Kuch Kuch Hota Hai; comedy / musical / drama / romance, India, 1998; D: Karan Johar, S: Shah Rukh Khan, Kajol, Rani Mukerji, Sana Saeed, Salman Khan, Farida Jalal, Anupam Kher
Rahul is a widowed man who is living with his 8-year old daughter Anjali. On her birthday, Anjali gets a posthumous letter of her late mother, Tina, which describes how they met: a decade ago, Rahul was a womanizing student in a University who loved to play basketball with tomboyish girl Anjali, but fell in love with the new transfer student, Tina, the daughter of the principal. Jealous at their infatuation, Anjali felt left alone and thus departed to another town. Back in present, Anjali (8) decides to track down the grown up Anjali in a kids' summer camp in order to try to make her fall in love with Rahul. Even though Anjali is engaged, she decides to marry Rahul after all.
A wonderfully sweet and sympathetic amalgamation of comedy and drama—and, somewhat to a lesser extent, musical as well—Karan Johar's directorial feature length debut film "Something Is Happening" marked the era of the 'new kids on the block' among the Bollywood cinema, since its freshness and modern tone were almost unheard off, and so unique that they attracted enough audience—even international—to enter the Top 5 among the highest grossing films of India's cinema of the 20th century. However, the film is assembled out of three segments which are not always even. The first one, where the 8-year old daughter is reading about how their parents met as students in a University, is the film's finest hour: almost every little scene is filled with so much detail, color and positive energy it is a blast, whereas the setting—from the campus on the beach up to the modern clothes of the students and cheerleaders—seems as if it plays out in America.

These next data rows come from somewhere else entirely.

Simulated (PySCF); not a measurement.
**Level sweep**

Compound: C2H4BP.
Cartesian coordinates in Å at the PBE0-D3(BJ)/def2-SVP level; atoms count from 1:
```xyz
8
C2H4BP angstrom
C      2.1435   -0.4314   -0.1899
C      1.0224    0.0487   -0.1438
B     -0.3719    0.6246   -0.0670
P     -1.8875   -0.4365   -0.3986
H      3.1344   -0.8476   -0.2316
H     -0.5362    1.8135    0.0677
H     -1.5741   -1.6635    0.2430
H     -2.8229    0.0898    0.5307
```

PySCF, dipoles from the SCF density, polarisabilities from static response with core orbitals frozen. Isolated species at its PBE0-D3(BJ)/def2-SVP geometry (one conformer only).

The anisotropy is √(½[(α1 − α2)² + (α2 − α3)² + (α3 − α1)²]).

The comic interaction between Rahul and Anjali (brilliant Kajol) has some indescribable chemistry, including their gestures, some of the jokes are howlingly funny (Rahul meeting Tina for the first time, trying to act cool by making fun of the principal - not knowing she is actually his daughter!) whereas others are just plain irresistibly sweet (the attractive Tina wonders why the students are always looking after her, and Anjali explains: "The guys are looking at you because... Hmm-Hmmm... And the girls are all curious at whom the guys are looking at, so they look at you too!"). The University segment is undoubtedly excellent, a 'tour-de-force'—but unfortunately the film then moves to the other two segments, which never repeat such ingenuity, and instead just settle on empty walk in the form of too much singing and the overlong segment where the grown up Rahul and Anjali re-unite in the summer camp—the film just doesn't know when to stop, and thus overstretches itself to 3 hours, until it depletes the viewers' concentration. Some jokes in the finale just seem strained—for instance, the moment where Anjali (8 years old) and the grown up Anjali call the reception, and Rahul accidentally talks over the phone to the other Anjali again, could have been perfectly romantic, but it just turned silly due to a lame idea that he could somehow not distinguish the voice of his little daughter from the grown up Anjali (!). It is a pity, since there is a great film in here—but it just needs a good editor to trim it to two hours. Overall, it seems that the first third of the film was so fantastic that rarely any contemporary Indian film could have reached it—not even the film's own second and third act.